Federal Communications Commission chairman Kevin Martin proposed modifying compelling the cable industry to quickly come up with data to help the FCC determine whether or not it needs to be more heavily regulated. And he said it looks like he has a majority to support that. He apparently didn't have the votes to support his initial suggestion that cable's market power had grown sufiiciently to trigger possible new rules.
That effort would put on hold the FCC's conclusion -- telegraphed by Martin to The New York Times -- that cable had met the so-called 70/70 market-concentration test that could justify and buttress a raft of new cable regulation. That finding comes in an annual report on competition the FCC makes to Congress.
That news came in an announcement Tuesday from Martin to reporters waiting for the start of the delayed FCC meeting, at which the commission planned to vote on the report. The meeting has been delayed for at least a few more hours, an FCC spokesman said at a little after noon.

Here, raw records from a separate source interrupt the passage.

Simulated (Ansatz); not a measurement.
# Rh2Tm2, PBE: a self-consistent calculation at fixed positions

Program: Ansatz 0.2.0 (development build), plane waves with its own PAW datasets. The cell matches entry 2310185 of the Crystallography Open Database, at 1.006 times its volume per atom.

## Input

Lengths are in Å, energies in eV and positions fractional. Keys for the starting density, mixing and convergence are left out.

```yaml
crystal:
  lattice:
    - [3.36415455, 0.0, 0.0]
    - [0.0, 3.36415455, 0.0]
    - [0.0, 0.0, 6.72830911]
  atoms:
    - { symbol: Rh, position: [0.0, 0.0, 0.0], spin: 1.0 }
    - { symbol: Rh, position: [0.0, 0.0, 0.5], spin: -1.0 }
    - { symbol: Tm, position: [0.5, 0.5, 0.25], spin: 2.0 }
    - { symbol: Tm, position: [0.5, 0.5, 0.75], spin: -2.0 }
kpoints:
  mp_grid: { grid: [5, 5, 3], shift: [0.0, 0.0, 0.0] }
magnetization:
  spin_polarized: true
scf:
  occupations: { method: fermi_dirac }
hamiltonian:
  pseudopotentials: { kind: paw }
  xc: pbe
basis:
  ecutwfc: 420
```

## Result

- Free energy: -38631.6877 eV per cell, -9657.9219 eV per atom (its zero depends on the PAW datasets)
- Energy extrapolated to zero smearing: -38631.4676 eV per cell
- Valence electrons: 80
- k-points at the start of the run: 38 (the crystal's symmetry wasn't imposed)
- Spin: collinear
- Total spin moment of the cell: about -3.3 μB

Martin said a majority of commissioners had expressed interest in seeking additional data from the cable industry in a "short time frame." He had been getting push back from his own Republican commissioners on that 70/70 conclusion, which had been based on data from Warren Communications that found that cable subscribership had passed the 70% figure that could trigger regulation.
Martin said the FCC planned to still use the Warren data, but it would supplement it with other industry data if the proposal were adopted. Warren has said that its data are good as far as they go but incomplete because some operators did not respond to its survey.
Martin said he had proposed asking for additional cable information Monday, but a majority of commissioners didn't seem interested. "It appears like they might be today," he said, adding, "As soon as we work that out, will decide whether we are going to go forward with that issue or not."
He continued, "Warren's data, I think, are the most reliable. It is the only industry source that distinguishes between systems that have 36 channels and those that don't, as the law requires. Concerns have been raised by several of the commissioners [including Robert McDowell, Deborah Taylor Tate and Jonathan Adelstein]. So one of the approaches that I think would be a reasonable step to take would be to say, 'OK, let's have the industry file the data so that we can determine whether we've reached it or not.’"
The 70/70 test is based only on systems with at least 36 channels.
It is unclear which of the other half-dozen media agenda items will remain on the schedule for Tuesday's meeting, but one already pulled would have allowed broadcasters to lease digital-TV spectrum to minorities and others to essentially franchise a TV station without the cost of building or buying them.
"The commissioners wanted some more time to think about the minority proposals," Martin said, although Democrats, for one, are already on the record saying it amounts to media "sharecropping."
Martin said the item requiring enhanced disclosure of TV stations' public-interest efforts was ready to go, but he wasn't sure where the leased-access item would end up. He is proposing to dramatically lower the price for leasing cable channels.